On Wed 31-10-12 01:56:04, Darrick J. Wong wrote:
> On Wed, Oct 31, 2012 at 09:14:41AM +1100, NeilBrown wrote:
> > On Tue, 30 Oct 2012 13:14:24 -0700 "Darrick J. Wong"
> > <[email protected]> wrote:
> >
> > > On Tue, Oct 30, 2012 at 08:19:41AM -0400, Martin K. Petersen wrote:
> > > > >>>>> "Neil" == NeilBrown <[email protected]> writes:
> > > >
> > > > Neil,
> > > >
> > > > >> Might be nice to make the sysfs knob tweakable. Also, don't forget to
> > > > >> add a suitable blurb to Documentation/ABI/.
> > > >
> > > > Neil> It isn't at all clear to me that having the sysfs knob
> > > > Neil> 'tweakable' is a good idea. From the md/raid5 perspective, I
> > > > Neil> would want to know for certain whether the pages in a give bio
> > > > Neil> are guaranteed not to change, or if they might. I could set the
> > > > Neil> BDI_CAP_STABLE_WRITES and believe they will never change, or test
> > > > Neil> the BDI_CAP_STABLE_WRITES and let that tell me if they might
> > > > Neil> change or not. But if the bit can be changed at any moment, then
> > > > Neil> it can never be trusted and so becomes worthless to me.
> > > >
> > > > I was mostly interested in being able to turn it on for devices that
> > > > haven't explicitly done so. I agree that turning it off can be
> > > > problematic.
> > >
> > > I'm ok with having a tunable that can turn it on, but atm I can't really think
> > > of a convincing reason to let people turn it /off/. If people yell loud enough
> > > I'll add it, but I'd rather not have to distinguish between "on because user
> > > set it on" vs "on because hw needs it".
> > >
> > > It'd be nice if the presence BDI_CAP_STABLE_WRITES meant that all filesystems
> > > would wait on page writes. Hrm, guess I'll see about adding that to the patch
> > > set. Though ISTR that at least the vfat and ext2 maintainers weren't
> > > interested the last time I asked.
> >
> > I'm still a little foggy on the exact semantics and use-cases for this flag.
> > I'll try to piece together the bits that I know and ask you to tell me what
> > I've missed or what I've got wrong.
> >
> > Stable writes are valuable when the filesystem or device driver calculates
> > some sort of 'redundancy' information based on the page in memory that is
> > about to be written.
> > This could be:
> > integrity data that will be sent with the page to the storage device
> > parity over a number of pages that will be written to a separate device
> > (i.e. RAID5/RAID6).
> > MAC or similar checksum that will be sent with the data over the network
> > and will be validated by the receiving device, which can then ACK or
> > NAK depending on correctness.
> >
> > These could be implemented in the filesystem or in the device driver, so
> > either should be able to request stable writes. If neither request stable
> > writes, then the cost of stable writes should be avoided.
>
> Most of the changes are in the VM; the only place where filesystem-specific
> bits are needed are for things like ext4 which override page_mkwrite. I'm not
> sure what you mean by the filesystem requesting stable writes; unless I'm
> missing something (it's late), it's only the storage device that has any sort
> of needs. The filesystem is free either to accomodate the need for stable
> writes, or ignore that and deal with the IO errors.
As it was noted somewhere else in the thread, if you compute data
checksums in the filesystem, you need stable pages as well.
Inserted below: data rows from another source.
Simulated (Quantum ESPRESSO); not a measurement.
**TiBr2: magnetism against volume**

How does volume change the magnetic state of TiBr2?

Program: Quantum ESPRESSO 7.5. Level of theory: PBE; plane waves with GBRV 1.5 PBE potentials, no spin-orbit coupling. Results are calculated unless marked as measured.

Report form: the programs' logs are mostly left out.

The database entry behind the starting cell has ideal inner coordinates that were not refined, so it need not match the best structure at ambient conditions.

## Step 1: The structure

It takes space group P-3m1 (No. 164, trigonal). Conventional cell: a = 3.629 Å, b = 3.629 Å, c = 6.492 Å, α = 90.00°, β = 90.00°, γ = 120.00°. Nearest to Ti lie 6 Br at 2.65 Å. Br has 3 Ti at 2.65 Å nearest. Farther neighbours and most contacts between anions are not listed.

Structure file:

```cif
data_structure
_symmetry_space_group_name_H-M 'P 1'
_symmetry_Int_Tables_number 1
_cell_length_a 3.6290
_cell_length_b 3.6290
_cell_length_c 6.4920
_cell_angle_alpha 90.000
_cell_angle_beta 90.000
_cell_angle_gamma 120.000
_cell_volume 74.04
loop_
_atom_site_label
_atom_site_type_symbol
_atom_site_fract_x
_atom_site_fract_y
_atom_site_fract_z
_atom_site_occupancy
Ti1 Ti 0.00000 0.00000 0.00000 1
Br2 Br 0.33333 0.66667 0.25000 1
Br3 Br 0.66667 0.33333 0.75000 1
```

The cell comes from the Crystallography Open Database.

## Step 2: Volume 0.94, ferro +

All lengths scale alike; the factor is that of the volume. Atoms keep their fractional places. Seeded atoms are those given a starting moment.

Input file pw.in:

> > For the device driver (or network transport), not getting stable writes when
> > requested might be a performance issue, or it might be a correctness issue.
> > e.g. if an unstable write causes a MAC to be wrong, the network layer can
> > simply arrange a re-transmit. If an unstable write causes RAID5 parity to
> > be wrong, that unstable write could cause data corruption.
> >
> > For the filesystem, the requirement to provide stable writes could just be a
> > performance cost (a few extra waits) or it could require significant
> > re-working of the code (you say vfat and ext2 aren't really comfortable with
> > supporting them).
>
> I vaguely recall that the reason for skipping vfat was that the maintainer
> didn't like the idea of paying the wait costs even on a disk that didn't
> require it. I think we're addressing that. As for ext2 there wasn't much
> comment, though I think Ted or someone mentioned that since it was "stable"
> code, it wasn't worth fixing. In any case, patching filemap_page_mkwrite to
> have a write_on_page_writeback seems to have fixed a number of filesystems
> (hfs, reiser, ext2...) with little fuss.
Yup, I sent you a patch for this a while ago. If stable pages are
conditional only for case which require them (or make a good use of them),
I have no problem with making all filesystems provide them. After changing
filemap_page_mkwrite(), there are 5 filesystems (ncpfs, ceph, cifs, ubifs,
ocfs2) which won't support stable pages. I can fix these once we agree on
the generic infrastructure.

> > Finally there is the VFS/VM which needs to provide support for stable
> > writes. It already does - your flag seems to just allow clients of the
> > VFS/VM to indicate whether stable writes are required.
> >
> > So there seem to be several cases:
> >
> > 1/ The filesystem wants to always use stable writes. It just sets the flag,
> > and the device will see stable writes whether it cares or not. This would
> > happen if the filesystem is adding integrity data.
> > 2/ The device would prefer stable writes if possible. This would apply to
> > iscsi (??) as it needs to add some sort of checksum before putting the
> > data on the network
> > 3/ The device absolutely requires stable writes, or needs to provide
> > stability itself by taking a copy (md/RAID5 does this). So it needs to
> > know whether each write is stable, or it cannot take advantage of stable
> > writes.
> >
> >
> > So I see a need for 2 flags here.
> > The first one is set by the device or transport to say "I would prefer
> > stable writes if possible".
>
> Yep, that seems to correspond with what the patch provides right now.
>
> > The second is set by the filesystem, either because it has its own needs, or
> > because it sees the first flag set on the device and chooses to honour it.
> > The VFS/VM would act based on this second flag, and devices like md/RAID5
> > would set the first flag, and assume writes are stable if the second flag is
> > also set.
>
> This is a trickier piece... I guess this means that the bdi has to keep track
> of how many clients are using it (it looks like multiple fses on a partitioned
> disk share the same bdi) and of those clients, which ones claim to support
> stable page writes. If all clients do, then the disk can assume that all
> writes headed to it will be stable. If even one doesn't, then I guess the
> device falls back to whatever strategy it used before (the raid5 copying).
>
> I guess we also need a way to pass these flags through md/dm if appropriate.
I'd like to keep things simple. It's not hard to make all filesystems
support stable pages so let's just do that to remove one variable from the
picture. Then we are in the situation where storage can request stable
pages by setting bdi bit and filesystem will obey. Also filesystem itself can
request stable pages by setting the bit and generic functions in mm will
take that into account. No need for two flags...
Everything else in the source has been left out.